Sunday 17 April 2016

If they want to shoot, let the first bullet lands on me.”Lawyer Daboe

Shortly before taking to the streets, the Secretary General of United Democratic Party Lawyer Ousainou Darboe prepared the mentality of family members (wives and children). The somber address could only be compared the statement of a soldier on a war mission.
“I’m ready to go to the streets to demand justice for my children,” Mr. Darboe told his family. “So do not worry about me. I have lived my life for The Gambia and have achieved a lot. If they want to shoot, let the first bullet lands on me.”
Lawyer Ousainou Darboe has always been a man who does not speak loosely but one who guards whatever he says. He has always been telling protest-frenzy Gambians that “when I say I will protest, I will be on the streets when the circumstance demands it. I will not tell people what they want to hear and not do it.”

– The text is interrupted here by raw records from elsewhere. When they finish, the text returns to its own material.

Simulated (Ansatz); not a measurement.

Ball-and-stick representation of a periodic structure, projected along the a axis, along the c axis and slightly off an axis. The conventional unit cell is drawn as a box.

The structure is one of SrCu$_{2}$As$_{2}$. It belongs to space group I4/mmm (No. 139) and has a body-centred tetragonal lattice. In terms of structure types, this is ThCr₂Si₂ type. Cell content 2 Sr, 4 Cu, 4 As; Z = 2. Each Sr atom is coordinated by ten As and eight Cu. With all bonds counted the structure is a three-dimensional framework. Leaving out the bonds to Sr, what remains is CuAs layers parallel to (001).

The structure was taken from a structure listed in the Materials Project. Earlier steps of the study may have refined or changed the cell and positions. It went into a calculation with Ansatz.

When news of the torture, coma and extra-judicial execution of Solo Sandeng (UDP’s Organising Secretary) came to light coupled with the government’s refusal to allow families and party officials access to them, Lawyer Darboe thought his options have narrowed down. He was determined to do what every leader who is worth the salt will do: lead your followers to demand justice. That was exactly what Ousainou Darboe had demonstrated and asked his executive members to do the same. He knew he was dealing with a paranoid regime that is more scared of its opponents than death. A regime that has been and continues to feed on the blood of innocent civilians. A regime that just two months back tortured to death Sheriff Dibba, the Secretary General of Gambia National Transport Control Association, for merely demanding a reduction of fuel prices in the country. Like majority of Gambians, Dibba did not understand why fuel prices was on the increase in The Gambia when crude oil price decreased.
Darboe advised that deputy executive members stay out of the peaceful. This strategic decision will keep the party running in case Darboe and others do not come back.
No sooner had the peaceful protest started than the Police Intervention Unit descended on the protesters, teargassing, beating and arresting them. The entire executive, including party leader, Kemeseng Jammeh, Alhagie Momodou Sanneh, Lamin Jatta and Femi Peters, were arrested and kept in custody.
The UDP Deputy Secretary General, Aji Yamundow Secka, has since stepped into the shoes of Mr. Darboe.
At a time our government should have busied itself with cleaning the mess of President Jammeh’s border crisis and ease burden on ordinary Gambians and Senegalese, we were shocked the dictatorial regime decided to open yet another bloody chapter. As a country, we are at a break or moment period – a period capable of putting our country in fire. The world must not watch idle and allow this madness to thrive.
Everyone agrees that without politics there is no democracy and without democracy there is no development. Shame on Jammeh’s style of democracy – a democracy that allows innocent blood to be spilt with families denied justice. Any blood that is wasted in the fight for The Gambia’s freedom will continue to be celebrated. Only cowards will commit a crime and remain hiding.